In our most recent issue, Chicago took to the waterways, with a new look at the Asian carp threat and a spectacular photo gallery of the turn-of-the-century Chicago River. Regarding the future river, Geoffrey Johnson sat down with architect Jeanne Gang for a lengthy Q&A about her new book, Reverse Effect: Renewing Chicago’s Waterways (Johnson will lead a panel on the river featuring Gang on Wednesday, December 7 at the Notebaert Nature Museum). It lays out an ambitious plan to reverse the river and reclaim the water; the goal, for Gang, is that the river “could be brought into the city as a part of the urban fabric and connect the Bridgeport and Pilsen neighborhoods…. The whole book is looking at the barrier as a catalyst to reimagining [this part of the city].”
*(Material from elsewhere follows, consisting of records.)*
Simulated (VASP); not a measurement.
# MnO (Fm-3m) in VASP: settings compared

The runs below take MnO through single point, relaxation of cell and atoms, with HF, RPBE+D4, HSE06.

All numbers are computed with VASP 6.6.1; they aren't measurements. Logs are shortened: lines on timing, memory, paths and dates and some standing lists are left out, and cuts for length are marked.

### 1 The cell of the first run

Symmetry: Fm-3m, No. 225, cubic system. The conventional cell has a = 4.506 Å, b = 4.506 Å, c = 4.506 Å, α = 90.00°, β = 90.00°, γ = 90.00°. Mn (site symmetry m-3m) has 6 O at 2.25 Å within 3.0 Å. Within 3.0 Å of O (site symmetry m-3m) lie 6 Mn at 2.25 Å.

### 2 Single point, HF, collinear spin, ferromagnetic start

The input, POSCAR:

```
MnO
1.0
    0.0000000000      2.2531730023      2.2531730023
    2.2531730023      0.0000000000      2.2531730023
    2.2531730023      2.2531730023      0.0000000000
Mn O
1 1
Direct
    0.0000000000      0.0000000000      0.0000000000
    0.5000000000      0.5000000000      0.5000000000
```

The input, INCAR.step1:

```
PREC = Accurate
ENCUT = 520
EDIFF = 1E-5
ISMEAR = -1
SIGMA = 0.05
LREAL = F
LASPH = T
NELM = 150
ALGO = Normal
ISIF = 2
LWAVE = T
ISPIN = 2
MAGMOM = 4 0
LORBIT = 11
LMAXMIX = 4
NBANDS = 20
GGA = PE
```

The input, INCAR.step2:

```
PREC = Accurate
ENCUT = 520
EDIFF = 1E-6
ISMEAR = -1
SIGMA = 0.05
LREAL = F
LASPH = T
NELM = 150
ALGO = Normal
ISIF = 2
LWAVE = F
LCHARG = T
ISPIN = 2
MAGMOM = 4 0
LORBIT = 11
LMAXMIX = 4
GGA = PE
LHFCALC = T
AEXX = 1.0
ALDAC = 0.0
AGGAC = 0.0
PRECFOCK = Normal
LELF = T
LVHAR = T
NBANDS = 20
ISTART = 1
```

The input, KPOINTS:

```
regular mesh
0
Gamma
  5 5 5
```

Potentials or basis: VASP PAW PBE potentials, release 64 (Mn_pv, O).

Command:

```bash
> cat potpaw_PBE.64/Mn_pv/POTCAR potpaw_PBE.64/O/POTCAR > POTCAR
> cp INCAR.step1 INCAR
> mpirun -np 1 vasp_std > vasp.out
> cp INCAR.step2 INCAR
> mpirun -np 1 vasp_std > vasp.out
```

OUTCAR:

It’s a long-held dream. Gang isn’t the first urban-design expert to grace our pages on the subject of the Chicago River; planner Robert Cassidy wrote “Our Friendless River” in 1979, a piece that inspired the Friends of the Chicago River. Cassidy describes how badly our sewage polluted the river, and how overwhelming the engineering efforts to divert it—Deep Tunnel, at three billion and counting and on pace to finish over fifty years after it began—were. The end result looks a lot like what inspires Gang about the river’s future:
Once the river’s quality is improved, its potential as a recreational and residential resource will increase dramatically. Its popularity could rival Lake Michigan’s. “The actual use of the lake is limited to people with big boats and lots of equipment,” says Walker Johnson, an architect with Holabird & Root and a lifelong sailor. But the river, he says, is “on an entirely different scale. There are a lot of people who have canoes and small boats who could use the river.”
Indeed, the river is a “blue-collar” waterway; it has long stood in the shadow of the Gold Coast image of the lakefront. Its gnarled fingers reach into the depths of the city’s working-class neighborhoods, places like Bridgeport, Ravenswood, Portage Park, and Pilsen, which have no direct access to the lake. Roughly ten percent of the city’s population lives within bicycling distance of the river.
What’s the rush? It’s the aforementioned carp threat, as Gang explains:
I’ve been involved with environmental issues in Chicago from the start of my practice. Actually, my thesis when I was at Harvard was about aerating and improving the Chicago River downtown. And I’ve been building up a pretty strong working knowledge of hydrology and green infrastructure potential. The idea to reverse the flow of the river and separate the watersheds has been floated out there, and there are a number of environmental groups that support it. One reason is because of the Asian carp. For this specific project, the NRDC—Natural Resources Defense Council—pointed out the location that they had in mind.
Re-reversing the river would be an expensive and time-consuming process, as Johnson found, because the bottom of the river would have to be cleaned of heavy metals and industrial waste. The third piece, besides Deep Tunnel and the to-be-determined carp solution, is losing “the unwelcome distinction of being the only big American city that fails to disinfect its sewage,” which is due around the same time as the final part of Deep Tunnel.